Voodoo Ridge
A Cordell Logan Mystery • Book 3
by David Freed
Why You'll Love This
A Cold War mystery locked in Sierra Nevada ice for sixty years — and the wrong man just found it.
- Great if you want: aviation-flavored mysteries with a wry, complicated protagonist
- The experience: brisk and breezy with dry humor cutting through genuine tension
- The writing: Freed writes with a reporter's eye — lean, precise, and quietly funny
- Skip if: you want deep character development over plot momentum
About This Book
A wreck hidden for nearly sixty years in the Sierra Nevada. A mummified pilot still at the controls. Whatever that plane was carrying when it vanished in 1956 was worth keeping secret — and someone intends to keep it that way. When flight instructor and reluctant hero Cordell Logan spots the wreckage from the air, he sets off a chain of events that threatens not just his own life but the fragile hope of a second chance with his ex-wife. Freed builds tension from two directions at once: the cold mystery buried in the mountains and the warmer, more complicated stakes waiting back on the ground.

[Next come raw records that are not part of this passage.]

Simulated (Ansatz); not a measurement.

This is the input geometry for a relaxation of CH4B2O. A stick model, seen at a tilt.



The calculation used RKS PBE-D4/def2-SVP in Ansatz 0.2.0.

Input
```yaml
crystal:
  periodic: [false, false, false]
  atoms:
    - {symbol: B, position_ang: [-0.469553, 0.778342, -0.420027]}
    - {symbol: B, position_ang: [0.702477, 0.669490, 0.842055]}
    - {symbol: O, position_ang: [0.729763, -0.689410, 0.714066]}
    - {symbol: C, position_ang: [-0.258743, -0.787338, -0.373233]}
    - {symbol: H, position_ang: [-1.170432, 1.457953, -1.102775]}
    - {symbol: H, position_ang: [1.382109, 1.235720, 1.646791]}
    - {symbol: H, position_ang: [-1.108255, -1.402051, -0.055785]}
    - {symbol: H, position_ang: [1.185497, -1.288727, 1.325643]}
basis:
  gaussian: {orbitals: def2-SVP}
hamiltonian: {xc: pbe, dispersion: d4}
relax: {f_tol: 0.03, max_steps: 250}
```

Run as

What separates this series from the crowded field of amateur-sleuth thrillers is Freed's voice — dry, self-aware, and genuinely funny without ever undercutting the danger. Logan is a former military assassin trying to live by Buddhist principles, and that contradiction gives the prose a wry, lived-in quality that plot mechanics alone rarely achieve. At 240 pages, the book moves with real economy, trusting readers to keep up. It rewards attention without demanding effort — the kind of mystery you finish in a sitting and immediately want to discuss.